Corruption buster back on track
After numerous death threats, the Eastern Cape’s education chief Modidima Mannya quit his job and fled the province on Tuesday, January 23—but returned two days later when he was offered protection.
Barely four months after assuming office as superintendent general of education in Bisho, Mannya and his family fed up with numerous death threats and being tailed by cars wherever he went packed their bags and fled to Johannesburg.
It is believed the threats stemmed from his successful anti-corruption crusade. A bodyguard had been assigned to protect Mannya after he raised concerns about his safety with MEC for Education Stone Sizani. However, the bodyguard was withdrawn when Pretoria told Bisho this constituted unauthorised expenditure.
Eastern Cape Premier Makhenkesi Stofile has, as part of Mannya’s agreement to return to the province, provided him with two bodyguards.
Stofile said the Scorpions, the VIP protection unit and the crime intelligence unit have been tasked to investigate the death threats. Mannya was not available for comment.
Last month Mannya asked three chief directors in his department to sign a letter stating that they accepted public responsibility for the Department of Education’s problems and sent it to the media for publication. The directors asked for forgiveness from the community and asked to be given a second chance to reshape the department.
Mannya also suspended three directors for providing the department with incorrect information on the redeployment of teachers. On Thursday January 18 senior officials in the education department, including Director General Philip Qokweni and finance director Phindiswa Mdikane, delivered an extraordinary written apology to Stofile for the disasters dogging the department.
In their statement of apology, about 50 heads of department admitted they had failed the government and the people of the Eastern Cape “appallingly”. They promised to improve their work and committed themselves to the province and its leadership. They accepted responsibility for the high failure and school dropout rates and for teachers who had gone without salaries and benefits for long periods.
In his response, Stofile said it was “laziness and corruption” which were hampering the process of successful delivery in the province. “All of you will one day be old and will experience what it feels like to be denied your pension money,” he told them.
The HRC said in a statement this week that the Constitution requires the state to “respect, promote and fulfil” the rights afforded to its citizens as stipulated in the Bill of Rights. The departments were to have submitted reports to the HRC by July 7 last year. The deadlines were later twice extended.
The alleged failure by the departments to respond to the HRC request is hardly surprising. Only last week in just one of several recent scathing judgements levelled against the departments by the Port Elizabeth and the Grahamstown High Courts Port Elizabeth Judge Frank Kroon slammed the education and welfare departments for ignoring a court order compelling the departments to perform their duties.
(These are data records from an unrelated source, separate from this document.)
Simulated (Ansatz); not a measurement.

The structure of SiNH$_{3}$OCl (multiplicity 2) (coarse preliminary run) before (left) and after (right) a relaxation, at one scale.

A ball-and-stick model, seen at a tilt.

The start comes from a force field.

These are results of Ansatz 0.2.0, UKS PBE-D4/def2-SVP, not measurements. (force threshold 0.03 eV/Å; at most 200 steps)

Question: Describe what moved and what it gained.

In one case the Department of Education has failed to pay a pension to a Port Elizabeth teacher who retired in 1997. Citing the education department’s lax attitude, Judge Kroon said: “The relevant officials do not treat particular cases with any sense of urgency or responsibility. “The officials concerned have not done their work properly and, secondly, ... they have caused a disservice and an injustice to citizens of this country.”
The judge also expressed his concern about the substantial costs involved with every civil action filed against the department and which would, in due course, have to be paid by the Bisho administration and the taxpayers.